The Painting on the right is called 'Sunrise' by artist Freddie Linsky. It's an acrylic on canvas and wouldn't look out of place in any modern art gallery. Yet the artist is only two years old.

Freddie's mother, a lecturer at the Hampstead School of Art and a freelance art critic, began posting Freddie's artwork online to collector, Charles Saatchi's online gallery, passing the work off as that of a more accomplished artist. Making up plausible descriptions such as this for 'Sunrise'...

"A bold use of colour. Inspired by the 'plein air' habit of painting by Monet, drawing on the natural world that surrounds us all."

You can read more about Freddie and see images of him at work in an article that appeared on the Daily Mail web site titled, Toddler fools the art world into buying his tomato ketchup paintings.

Whilst Freddie's Mum admits it was all just for a bit of a laugh, things began to get serious when Freddie's work started to sell and he got offers to exhibit his work in real world galleries.

Now I'm must admit that Freddie's work isn't half bad. It's not ground breaking but it does have the freedom of expression that only comes with childhood. Before the realisation sets in that paintings are supposed to look like something that can be recognised (or so we think).

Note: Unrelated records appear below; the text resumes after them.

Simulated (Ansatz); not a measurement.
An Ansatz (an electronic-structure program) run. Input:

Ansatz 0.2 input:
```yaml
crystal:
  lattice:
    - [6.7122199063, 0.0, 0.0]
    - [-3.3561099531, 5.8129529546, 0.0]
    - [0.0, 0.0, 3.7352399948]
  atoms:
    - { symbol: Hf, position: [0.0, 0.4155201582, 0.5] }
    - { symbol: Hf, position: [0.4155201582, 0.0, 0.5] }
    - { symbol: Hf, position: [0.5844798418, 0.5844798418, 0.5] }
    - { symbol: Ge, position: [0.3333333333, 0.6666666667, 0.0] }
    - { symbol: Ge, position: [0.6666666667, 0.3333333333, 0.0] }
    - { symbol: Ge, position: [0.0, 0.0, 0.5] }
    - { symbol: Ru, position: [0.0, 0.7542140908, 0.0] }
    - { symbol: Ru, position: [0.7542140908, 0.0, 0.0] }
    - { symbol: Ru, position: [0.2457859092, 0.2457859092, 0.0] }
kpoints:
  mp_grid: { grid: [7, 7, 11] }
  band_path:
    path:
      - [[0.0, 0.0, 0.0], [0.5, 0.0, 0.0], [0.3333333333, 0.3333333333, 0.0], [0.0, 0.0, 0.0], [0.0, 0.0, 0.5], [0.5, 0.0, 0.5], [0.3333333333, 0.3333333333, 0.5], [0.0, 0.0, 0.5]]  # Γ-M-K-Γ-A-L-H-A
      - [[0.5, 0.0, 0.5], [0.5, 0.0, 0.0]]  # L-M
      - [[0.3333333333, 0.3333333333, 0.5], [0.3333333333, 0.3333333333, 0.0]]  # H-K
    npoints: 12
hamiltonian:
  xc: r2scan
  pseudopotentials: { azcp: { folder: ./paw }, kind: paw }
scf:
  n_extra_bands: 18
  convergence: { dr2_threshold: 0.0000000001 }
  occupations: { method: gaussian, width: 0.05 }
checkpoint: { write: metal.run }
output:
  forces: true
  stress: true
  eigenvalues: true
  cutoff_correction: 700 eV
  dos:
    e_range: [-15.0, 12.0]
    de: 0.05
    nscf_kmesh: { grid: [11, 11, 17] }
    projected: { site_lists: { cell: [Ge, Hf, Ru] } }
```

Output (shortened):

However, given that his mum has talked him up in such a way as to fool respected galleries and collectors into thinking he's much more established, I'd say she's probably set Freddie's career back a couple of years. Considering Freddie's two that means he's probably, at the very least, going to have to go back to using the ketchup that he began with.

Many people have the view that abstract expressionism (which is what Freddie's art is) has no place being called art. I disagree. This kind of art can be very powerful, moving and/or just plain pleasing to the eye. However, at some point we have to stop fooling ourselves into thinking that this kind of art requires advanced technical skill. It doesn't - as Freddie and his contemporaries (and he does have them - think four year old Marla) clearly demonstrate.

Personally I find creating art like Freddie's difficult because I'm find it hard to attach my emotions to non subjective mark making. It just doesn't express everything I have to say. However if you really enjoy just making those marks and gestures you can really make an abstract work seem alive.

At some point we have to admit that this kind of art is accessible to toddlers simply because they just enjoy spreading the paint around.